The Post-Productive Economy

Thursday, August 22nd, 2013

Kevin Kelly takes a look at some farm houses under construction in remote areas of Yunnan province China:

They were not unusual; farmsteads this size were everywhere in rural China. Note the scale of these massive buildings. Each support post is cut from a single huge tree. The massive earth walls are three stories high and taper toward the top. They are homes for a single extended family built in the traditional Tibetan farmhouse style. They are larger than most middle-class American homes. The extensive wood carvings inside and outside will be painted in garish colors, like this family room shown in a finished home. This area of Yunnan is consider one of the poorer areas in China, and the standard of living of the inhabitants here would be classified as “poor.”

Yunan Mansion 1

Part of the reason is that these homes have no running water, no grid electricity, and no toilets. They don’t even have outhouses.

Yunan Mansion 2

But the farmers and their children who live in these homes all have cell phones, and they have accounts on the Chinese versions of Twitter and Facebook, and recharge via solar panels.

Yunan Mansion 3

Robert Gordon asks, Is U.S. Economic Growth Over?, and answers, yes, because our current information revolution is obviously not as important as previous industrial revolutions:

With option A you are allowed to keep 2002 electronic technology, including your Windows 98 laptop accessing Amazon, and you can keep running water and indoor toilets; but you can’t use anything invented since 2002. Option B is that you get everything invented in the past decade right up to Facebook, Twitter, and the iPad, but you have to give up running water and indoor toilets. You have to haul the water into your dwelling and carry out the waste. Even at 3am on a rainy night, your only toilet option is a wet and perhaps muddy walk to the outhouse. Which option do you choose?

[...]

I have posed this imaginary choice to several audiences in speeches, and the usual reaction is a guffaw, a chuckle, because the preference for Option A is so obvious.

To the farmers in rural China, Option A is not obvious at all.

Comments

  1. Grasspunk says:

    These houses must have some form of generated power. How do they charge their cellphones?

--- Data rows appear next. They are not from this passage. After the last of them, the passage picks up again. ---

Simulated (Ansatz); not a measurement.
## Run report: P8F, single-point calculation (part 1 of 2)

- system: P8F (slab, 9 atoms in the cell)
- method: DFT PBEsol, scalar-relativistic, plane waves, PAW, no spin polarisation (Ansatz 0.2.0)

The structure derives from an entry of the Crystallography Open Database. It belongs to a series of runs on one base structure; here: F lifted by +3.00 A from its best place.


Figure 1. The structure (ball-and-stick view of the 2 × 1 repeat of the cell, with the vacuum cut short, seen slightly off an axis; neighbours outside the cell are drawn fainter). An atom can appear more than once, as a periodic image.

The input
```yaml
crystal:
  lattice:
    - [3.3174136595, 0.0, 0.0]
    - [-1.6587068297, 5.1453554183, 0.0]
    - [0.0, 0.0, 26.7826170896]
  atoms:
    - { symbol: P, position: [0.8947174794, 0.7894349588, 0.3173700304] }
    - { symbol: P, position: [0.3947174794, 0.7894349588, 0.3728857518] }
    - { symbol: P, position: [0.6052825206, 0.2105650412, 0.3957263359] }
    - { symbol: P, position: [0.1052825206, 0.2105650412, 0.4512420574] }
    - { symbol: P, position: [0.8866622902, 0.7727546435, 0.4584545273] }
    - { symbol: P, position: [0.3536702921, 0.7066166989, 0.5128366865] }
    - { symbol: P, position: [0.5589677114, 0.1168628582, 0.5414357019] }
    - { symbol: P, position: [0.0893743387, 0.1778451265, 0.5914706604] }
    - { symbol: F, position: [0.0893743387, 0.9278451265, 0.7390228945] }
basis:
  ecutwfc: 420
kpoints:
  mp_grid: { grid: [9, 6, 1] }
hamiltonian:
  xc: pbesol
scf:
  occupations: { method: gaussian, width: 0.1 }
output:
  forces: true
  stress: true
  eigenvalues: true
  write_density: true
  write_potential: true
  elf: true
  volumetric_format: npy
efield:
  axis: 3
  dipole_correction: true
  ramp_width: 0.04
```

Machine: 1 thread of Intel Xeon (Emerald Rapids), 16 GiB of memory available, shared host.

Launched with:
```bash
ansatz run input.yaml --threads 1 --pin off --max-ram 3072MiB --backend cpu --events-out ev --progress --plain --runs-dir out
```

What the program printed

    There are still a fair few farmhouses here (SW France) that aren’t that modern. I’ve seen them without water and electricity, but there’s always a well outside or sometimes in the basement. They’ve nearly all been modernized at some point in the last 50 years. There are still a few unmodernized, but they’d be rarely occupied. Gotta have that TV.

    The outdoor toilet without a light used to be seen a few times in Sydney rentals when I was a student. The DIY boom has removed most of those by now I suspect.

  2. Isegoria says:

    They have solar chargers for their phones.

  3. Grasspunk says:

    They may have petrol or diesel generators for larger tasks, although I’m wondering how much of modern life needs more than solar charging. The washing machine, for sure, but maybe they do hand washing.

    This guy is an interesting read, although there’s something embarrassing about reading about someone working way harder than me.

    Still, it does say something about how you measure standard of living.

  4. Baduin says:

    With option A you can keep running water and indoor toilets; but you can’t drink. Option B is that you can drink as much fire-water as you like, but you have to give up running water and indoor toilets.

    To the American Indians, Siberian natives etc , Option A was not obvious at all. (…)

    Most of the hunter-gatherer tribes didn’t have such access to resources as these Yunnan farmers, but even in their poorer environment they still chose to use their meager cash to buy vast amounts of alcohol over the benefits of investment in agriculture, education or manufacturing. Drink before work. It is an almost universal choice.

    So if people value the benefits of vodka so much why don’t we see this value reflected in the growth of the economy?

    That is the question!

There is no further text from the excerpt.